After a reboot, my server would intermittently fail to boot with RAID arrays coming up degraded. On closer inspection, the culprit was nvme1 failing to initialize -- kernel logs showed CSTS=0x1 controller reset failures from the Phison E18 controller inside the Seagate FireCuda 530 drives.
The cascade looked like this:
nvme1 controller reset (CSTS=0x1)
-> RAID assembly stalls (nvme1n1p* never appears)

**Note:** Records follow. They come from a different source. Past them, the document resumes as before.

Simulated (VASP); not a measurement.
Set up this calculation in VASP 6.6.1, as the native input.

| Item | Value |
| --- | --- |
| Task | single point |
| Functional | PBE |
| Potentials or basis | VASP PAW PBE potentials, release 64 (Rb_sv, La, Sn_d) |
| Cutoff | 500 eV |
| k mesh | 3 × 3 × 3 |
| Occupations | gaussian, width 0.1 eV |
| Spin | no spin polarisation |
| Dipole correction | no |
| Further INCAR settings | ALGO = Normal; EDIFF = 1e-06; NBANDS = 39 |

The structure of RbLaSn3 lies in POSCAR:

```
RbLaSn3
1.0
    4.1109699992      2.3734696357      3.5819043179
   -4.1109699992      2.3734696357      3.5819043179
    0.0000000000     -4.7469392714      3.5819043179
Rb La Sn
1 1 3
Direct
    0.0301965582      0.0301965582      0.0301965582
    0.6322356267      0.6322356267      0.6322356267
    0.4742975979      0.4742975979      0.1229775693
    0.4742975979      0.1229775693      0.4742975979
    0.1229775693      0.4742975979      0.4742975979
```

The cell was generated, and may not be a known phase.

-> /boot/efi mount times out (90s)
-> local-fs.target fails -> cascading service failures
-> boot fails entirely, requires cold power cycle
| Component | Details |
|-----------|---------|
| Motherboard | Supermicro H12SSL-NT v1.02, BIOS 3.3 |
| CPU | AMD EPYC (single socket) |
| NVMe Drives | 2x Seagate FireCuda 530 4TB (ZP4000GM30013) |
| NVMe Controller | Phison PS5018-E18 |
| RAID | 3x mdraid1 (md0, md1, md2) across both drives |
The Phison E18 NVMe controller has a known issue with power state transitions on AMD EPYC platforms. Turned out the problem involved three independent layers of power management -- fixing just one isn't enough:
| Layer | What it controls | Kernel parameter |
|-------|-----------------|-----------------|
| **APST** | NVMe controller's internal autonomous power states | `nvme_core.default_ps_max_latency_us=0` |
| **ASPM** | PCIe link power management (the wires between CPU and device) | `pcie_aspm=off` |
| **D3cold** | Full power removal from the PCIe device during shutdown | udev rule: `ATTR{d3cold_allowed}="0"` |
During shutdown, the kernel puts PCIe devices into D3 (low power state). With D3cold enabled (the default), the NVMe controller's power can be fully removed. On warm reboot, the PCIe bus reactivates but the Phison E18 controller fails to transition from D3cold back to D0 -- resulting in CSTS=0x1 (Controller Fatal Status). A cold boot (full power cycle) works because the entire PCIe bus gets a clean power-on initialization.
Both drives are identical model and firmware, but they occupy different PCIe slots routed through different IOMMU groups on the AMD EPYC I/O die. The different physical slot routing causes different power state timing behavior. This is consistent with reports in Linux kernel bug databases.
Both drives were initially running firmware SU6SM005. Seagate's release notes for SU6SM100 address controller stability for this class of issue -- but as I found out, the firmware update alone wasn't sufficient.
# Confirm the SMART error counters are climbing
sudo nvme smart-log /dev/nvme0
sudo nvme smart-log /dev/nvme1
# Check firmware revision on both drives
sudo nvme id-ctrl /dev/nvme0 | grep ^fr
sudo nvme id-ctrl /dev/nvme1 | grep ^fr
# Output: fr : SU6SM005
# Confirm the controller errors in the ring buffer
dmesg | grep -iE "nvme.*reset|nvme.*CSTS|nvme.*timeout"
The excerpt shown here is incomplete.